WHEN I was invited to participate in ‘Representation4’ to be held at the Triva Contemporary Gallery in Thiruvananthapuram, Kerala, I decided that it has to be on my own nostalgia.
Fifteen years since I moved to New Delhi after graduating in arts from Thiruvananthapuram, this is the first time that I have been asked to participate in a show here. Many things came to mind, among them the deep impact that one movie had left on me — Nostalgia by Andrei Tarkovsky, his first movie in exile.
The movie is set in Italy — where he arrived in 1982 and never returned to Soviet Union — and explores an expatriate Russian composer's feelings of displacement. The protagonist, a Russian poet called Andrei Gortchakov, accompanied by guide and translator Eugenia, travels through Italy researching the life of the Russian composer who lived in the 18th century. In an ancient spa town, he meets the lunatic Domenico, who years earlier had imprisoned his own family in a barn to save them from the evils of the world. As Eugenia seeks to tempt Gortchakov, he, sensing some deep truth in Domenico, becomes drawn to the lunatic. In a series of dreams, the poet's nostalgia for his homeland and his longing for his wife, his ambivalent feelings for Eugenia and her Italy, and his sense of kinship with Domenico gets intertwined.
In July 1984, Andrei Tarkovsky called a press conference in Milan and announced to the world that he would never return to the Soviet Union. When a journalist asked him if he would be seeking political exile in Italy, Tarkovsky answered, "I'm telling you a drama. You cannot ask me bureaucratic questions. Which country? I don't know. It's like asking me in which cemetery I wish to bury my children"...

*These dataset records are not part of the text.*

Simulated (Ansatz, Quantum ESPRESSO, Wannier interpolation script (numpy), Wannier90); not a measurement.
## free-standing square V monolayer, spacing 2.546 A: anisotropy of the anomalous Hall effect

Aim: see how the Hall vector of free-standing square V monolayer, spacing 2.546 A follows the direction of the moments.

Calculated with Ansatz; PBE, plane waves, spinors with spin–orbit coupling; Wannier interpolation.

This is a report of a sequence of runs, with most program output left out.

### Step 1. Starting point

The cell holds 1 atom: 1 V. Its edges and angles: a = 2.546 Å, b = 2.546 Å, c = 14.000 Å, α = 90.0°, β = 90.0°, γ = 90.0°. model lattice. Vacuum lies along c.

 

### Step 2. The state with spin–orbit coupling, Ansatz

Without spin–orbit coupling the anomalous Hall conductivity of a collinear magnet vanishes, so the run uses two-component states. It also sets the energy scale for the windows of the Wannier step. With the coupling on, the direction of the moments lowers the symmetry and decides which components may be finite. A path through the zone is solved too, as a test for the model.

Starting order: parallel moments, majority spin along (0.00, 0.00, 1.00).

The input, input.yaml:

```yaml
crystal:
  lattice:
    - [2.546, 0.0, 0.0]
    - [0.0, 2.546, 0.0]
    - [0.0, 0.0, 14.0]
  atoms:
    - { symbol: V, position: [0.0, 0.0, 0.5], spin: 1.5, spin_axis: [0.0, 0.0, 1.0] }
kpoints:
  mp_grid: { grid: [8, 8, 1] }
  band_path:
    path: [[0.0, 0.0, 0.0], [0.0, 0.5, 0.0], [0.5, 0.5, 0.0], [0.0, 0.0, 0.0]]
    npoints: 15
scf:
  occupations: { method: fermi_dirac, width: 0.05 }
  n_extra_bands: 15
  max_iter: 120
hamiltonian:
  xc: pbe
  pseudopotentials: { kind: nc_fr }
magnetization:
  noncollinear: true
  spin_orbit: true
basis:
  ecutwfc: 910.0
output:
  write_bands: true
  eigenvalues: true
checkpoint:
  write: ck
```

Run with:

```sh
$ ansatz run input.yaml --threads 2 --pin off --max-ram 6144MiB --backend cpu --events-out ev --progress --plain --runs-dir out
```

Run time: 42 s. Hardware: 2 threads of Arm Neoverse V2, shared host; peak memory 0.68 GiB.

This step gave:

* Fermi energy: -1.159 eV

Nostalgia, as against homesickness, is a creative longing. To quote Jalaluddin Rumi, “A lover loves the love for bread, not the bread...” An artist’s nostalgia goes beyond the idea of home and homeland and pauses at the gates of life...only to begin the journey all over again. My first work in this triad is inspired from the last shot of Tarkovsky’s epic, while the second one is time reversed against pickets of memory. and the third is my own nostalgia towards Tarkovsky’s Nostalgia.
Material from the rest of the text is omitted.